Blair Iraq war inquiry: Calculus of risk on WMD changed after 9/11

Testifying in front of a special inquiry into the Iraq war, former British Prime Minister Tony Blair said he had told President George W. Bush that they had to deal with the WMD threat even if it meant a regime change in Iraq. Blair denied any secret deals.

Former British Prime Minister Tony Blair began testifying in front of a special Iraq inquiry about Britain’s involvement in the war on Friday morning. Among the many issues he will be asked to address, Mr. Blair is expected to answer questions about when Britain decided to commit troops to Iraq and whether intelligence reports about weapons of mass destruction were embellished to make a case for the war.

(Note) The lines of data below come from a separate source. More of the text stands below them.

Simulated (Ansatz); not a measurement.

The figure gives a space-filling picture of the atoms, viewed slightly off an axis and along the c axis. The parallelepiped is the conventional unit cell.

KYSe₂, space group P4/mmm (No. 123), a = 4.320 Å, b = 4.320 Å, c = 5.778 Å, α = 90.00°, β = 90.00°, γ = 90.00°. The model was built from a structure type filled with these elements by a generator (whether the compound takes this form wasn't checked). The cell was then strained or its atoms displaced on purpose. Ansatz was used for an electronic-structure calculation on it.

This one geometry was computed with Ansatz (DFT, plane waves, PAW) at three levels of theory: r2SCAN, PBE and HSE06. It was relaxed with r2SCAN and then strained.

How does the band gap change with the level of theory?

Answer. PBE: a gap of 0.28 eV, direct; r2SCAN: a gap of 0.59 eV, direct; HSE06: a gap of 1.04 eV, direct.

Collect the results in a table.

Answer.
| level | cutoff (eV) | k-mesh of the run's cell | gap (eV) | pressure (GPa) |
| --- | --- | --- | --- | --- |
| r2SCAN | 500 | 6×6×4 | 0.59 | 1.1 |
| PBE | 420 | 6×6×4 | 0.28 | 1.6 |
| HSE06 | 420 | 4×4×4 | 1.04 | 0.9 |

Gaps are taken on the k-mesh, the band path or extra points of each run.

Blair has faced much criticism for involving Britain in the unpopular war, and the inquiry is seen by many as a critical moment for not only Blair, but for the entire nation as they try to understand the motivations that led them into the war. The inquiry is Britain’s third major investigation into the Iraq war.

Blair opened the inquiry by saying that, while the threat posed by Saddam Hussein did not increase after 9/11, the “whole calculus of risk” changed. He told the inquiry that the attacks made the threat of terrorism much more daunting to the United States and the United Kingdom, and the two nations had to ensure that terrorist organizations could not acquire weapons of mass destruction, reports the Guardian, which broadcast the hearing live on its website with other major news organizations.

The question of when exactly Blair decided to commit troops to a war in Iraq will also be central to the inquiry. The Daily Telegraph reports that there is much speculation that he could have agreed to go to war in Iraq as early as April 2002, 11 months before the invasion, during a visit with former President George W. Bush in Crawford, Texas. If this is true, it could raise other questions about the veracity of intelligence reports that brought the UK into the war.

So far, though, Blair has denied any secret deals with President Bush. Speaking at the inquiry, he said that he had told the former US commander-in-chief that they had to deal with the weapons of mass destruction threat, even if it meant a regime change in Iraq. The BBC reports that Blair insisted that he had always been “open” about his dealings with Bush and their plans for Iraq.

Outside the inquiry, hundreds of protesters gathered with some calling for Blair to be charged with war crimes and others calling him a “coward.” Those hoping for a major revelation about the war, however, are likely to be disappointed, reports Al Jazeera’s London correspondent Alan Fisher.

Meanwhile, the inquiry has also expressed frustration with the British government’s refusal to release a series of top-secret documents about the Iraq war, reports The Times of London. Sir John Chilcot, head of the inquiry, said that the documents are critical so that members of the inquiry can properly question officials about the war. The government must now provide the inquiry with a detailed explanation of its refusal to release the documents.